Flexible working rights – what’s new as of 30th June 2014
At the beginning of this week we entered a new era of flexible working rights. Yet research from remote access software company, LogMeIn, has shown that only 29% of managers are aware of the changes that have come into effect.
It appears there is a lot of work to do yet to spread the message of what is and isn’t allowed so, to clarify, let’s talk through the main changes.
The biggest difference is that the right to make a flexible working request now applies to all staff (full-time or part-time) who meet the qualifying period of 26 weeks continuous service. Prior to 30th June this right only applied to parents with a child under the age of 17 (18, in the case of disability) or to those with caring responsibilities for adults. It should be pointed out that this remains a right to request only – employers have no statutory obligation to accept the flexible working request and can still, therefore, refuse them providing there is a legitimate business reason to do so.
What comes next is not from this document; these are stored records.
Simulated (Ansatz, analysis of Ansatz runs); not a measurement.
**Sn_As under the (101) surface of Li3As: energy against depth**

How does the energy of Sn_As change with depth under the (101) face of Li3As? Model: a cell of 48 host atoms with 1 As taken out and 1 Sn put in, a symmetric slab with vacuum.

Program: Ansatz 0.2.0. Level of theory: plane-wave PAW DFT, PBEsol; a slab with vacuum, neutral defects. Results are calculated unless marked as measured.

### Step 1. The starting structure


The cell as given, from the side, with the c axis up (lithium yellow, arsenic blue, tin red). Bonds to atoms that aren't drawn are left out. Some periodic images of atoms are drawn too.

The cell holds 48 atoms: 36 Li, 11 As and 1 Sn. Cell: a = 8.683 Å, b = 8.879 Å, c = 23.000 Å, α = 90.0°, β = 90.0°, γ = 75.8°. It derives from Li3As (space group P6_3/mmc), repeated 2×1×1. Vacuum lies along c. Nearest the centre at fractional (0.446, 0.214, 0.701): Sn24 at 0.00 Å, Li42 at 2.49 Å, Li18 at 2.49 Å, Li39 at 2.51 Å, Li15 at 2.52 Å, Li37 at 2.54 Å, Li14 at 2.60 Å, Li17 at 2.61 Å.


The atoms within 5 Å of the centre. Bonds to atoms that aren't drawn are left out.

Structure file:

The very strict time-tabled procedure that workers and employers previously had to adhere to when applying and responding to such a request has now been loosened. Employers are now required to deal with requests in a ‘reasonable manner’ and within a three month period. ACAS (The Advisory, Concilliation and Arbitration Service) have produced a useful Code of Practice on how this should be interpreted. As with before, employees are only allowed to submit one flexible working request in a 12 month period.
A final change is that the employee no longer has a statutory right to appeal against the decision, and they no longer have a right of accompaniment to the meeting to discuss the request. However, in both cases ACAS recommend consideration of these to be good practice. If a request for flexible working is refused, the employee must make any claims to an employment tribunal within 3 months.